Net Neutrality Having had a number of awful experiences as a Comcast broadband subscriber, I’m prepared to believe six terrible things about the company before breakfast. But I’m having a hard time buying the accusations currently being leveled against it by Level 3 Communications.
As most Concurrent Media readers probably know by now, Level 3 issued a press release Monday accusing Comcast of “putting up a toll booth at the borders of its broadband Internet access network, enabling it to unilaterally decide how much to charge for content which competes with its own cable TV and Xfinity delivered content.” At issue is a demand by Comcast that Level 3 enter into the same sort of commercial agreement Comcast has with other CDNs to carry their traffic over its last-mile network.
Up to now, Level 3 has had a no-cost peering arrangement with Comcast because the amount of data the two exchanged was roughly equal. That changed this month when Level 3 secured an exclusive CDN deal with Netflix, which meant Level 3 is now sending far more traffic to Comcast that Comcast is sending the other way. According to Comcast, its standard policy is to seek a commercial (i.e. paid) agreement with other operators when the traffic flow between the two becomes so one-sided as to fall outside the rough parity principle of a traditional peering agreement.
Level 3, however, is now waving the bloody shirt of net neutrality, accusing Comcast of violating “the spirit and letter of the FCC’s proposed Internet Policy principles and other regulations and statutes,” and vowing to seek relief from the FCC.
Comcast fired back with a press release of its own accusing Level 3 of trying “to pressure Comcast into accepting more than a twofold increase in the amount of traffic Level 3 delivers onto Comcast’s network — for free. In other words, Level 3 wants to compete with other CDNs, but pass all the costs of that business onto Comcast and Comcast’s customers, instead of Level 3 and its customers.”
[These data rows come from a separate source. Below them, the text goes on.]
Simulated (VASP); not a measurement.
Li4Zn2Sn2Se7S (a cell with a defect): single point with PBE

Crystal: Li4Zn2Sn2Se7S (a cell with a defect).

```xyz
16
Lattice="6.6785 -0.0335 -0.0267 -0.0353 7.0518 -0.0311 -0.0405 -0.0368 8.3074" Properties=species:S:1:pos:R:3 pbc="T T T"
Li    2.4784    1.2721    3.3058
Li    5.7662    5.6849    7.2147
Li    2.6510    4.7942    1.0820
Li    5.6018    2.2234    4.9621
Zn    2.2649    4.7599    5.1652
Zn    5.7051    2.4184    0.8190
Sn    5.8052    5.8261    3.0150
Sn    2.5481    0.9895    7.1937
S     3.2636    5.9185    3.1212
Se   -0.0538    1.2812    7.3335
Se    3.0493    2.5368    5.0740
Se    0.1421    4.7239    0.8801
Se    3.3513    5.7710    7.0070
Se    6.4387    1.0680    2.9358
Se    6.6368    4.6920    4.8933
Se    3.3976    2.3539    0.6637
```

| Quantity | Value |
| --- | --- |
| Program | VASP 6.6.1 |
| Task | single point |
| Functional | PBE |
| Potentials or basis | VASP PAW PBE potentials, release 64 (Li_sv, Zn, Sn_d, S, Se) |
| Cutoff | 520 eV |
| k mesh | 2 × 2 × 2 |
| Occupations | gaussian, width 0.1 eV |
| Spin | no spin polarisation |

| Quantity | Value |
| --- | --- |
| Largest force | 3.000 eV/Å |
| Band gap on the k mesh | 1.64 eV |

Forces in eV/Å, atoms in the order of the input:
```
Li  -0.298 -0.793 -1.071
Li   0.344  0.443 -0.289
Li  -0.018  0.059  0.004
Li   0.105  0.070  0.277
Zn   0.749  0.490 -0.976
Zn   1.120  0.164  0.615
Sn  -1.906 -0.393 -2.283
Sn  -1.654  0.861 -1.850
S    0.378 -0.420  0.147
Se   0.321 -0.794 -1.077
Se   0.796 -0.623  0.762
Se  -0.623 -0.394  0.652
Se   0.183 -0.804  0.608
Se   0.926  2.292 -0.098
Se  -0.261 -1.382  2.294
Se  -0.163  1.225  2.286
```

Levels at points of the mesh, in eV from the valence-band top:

The battle has now been fully joined, with proponents and opponents of FCC action on net neutrality each seeing vindication of their position in the dispute.
I see a more mundane dynamic at work. To me it feels more like Level 3 made a bad deal with Netflix to win the business away from Akamai and Limelight and is now panicking over how to make the numbers work. It must have come in at a pretty aggressive price for the CDN-service portion of the deal to get Netflix to consolidate all of its business with a single vendor. Typically, content providers like to spread their CDN business over at least two vendors, in case peaks in demand overwhelm their main CDN’s network and to keep everyone honest by playing vendors off against each other.
Level 3 also agreed to assume the full cost of storing Netflix’s entire streaming library. As I noted in a previous post, that’s a very nice deal point for Netflix, but for Level 3, not so much. Basically, it’s a big fixed cost against the Netflix deal that CDN’s do not typically take on and that will change the way the numbers work internally — not in a good way — for Level 3
The simplest explanation for what’s going on here is that Level 3 backed into a number for its deal with Netflix based on certain assumptions about what its own costs would be to deliver all of the services it promised, and is now discovering those assumptions were wrong. So now it’s looking for leverage with Comcast to try to get those costs back in line with its assumptions by invoking net neutrality.
The tell here is that Netflix has been silent about the dispute, at least publicly. If Netflix truly believed its streaming business were being threatened by Comcast for strategic reasons (as opposed to a simple price dispute), it, too, would be shouting from the roof tops about net neutrality and the perfidy of Comcast.
This sentence from Level 3’s own press release also tells you Netflix did not have its back in its dispute with Comcast:
“On November 22, after being informed by Comcast that its demand for payment was ‘take it or leave it,’ Level 3 agreed to the terms, under protest, in order to ensure customers did not experience any disruptions.
If Netflix believed this was really a net neutrality issue, it would have had Level 3’s back. Instead, Netflix appears to have told Level 3 that any problem it was having getting a deal done with Comcast was Level 3’s problem, which forced Level 3 to cave.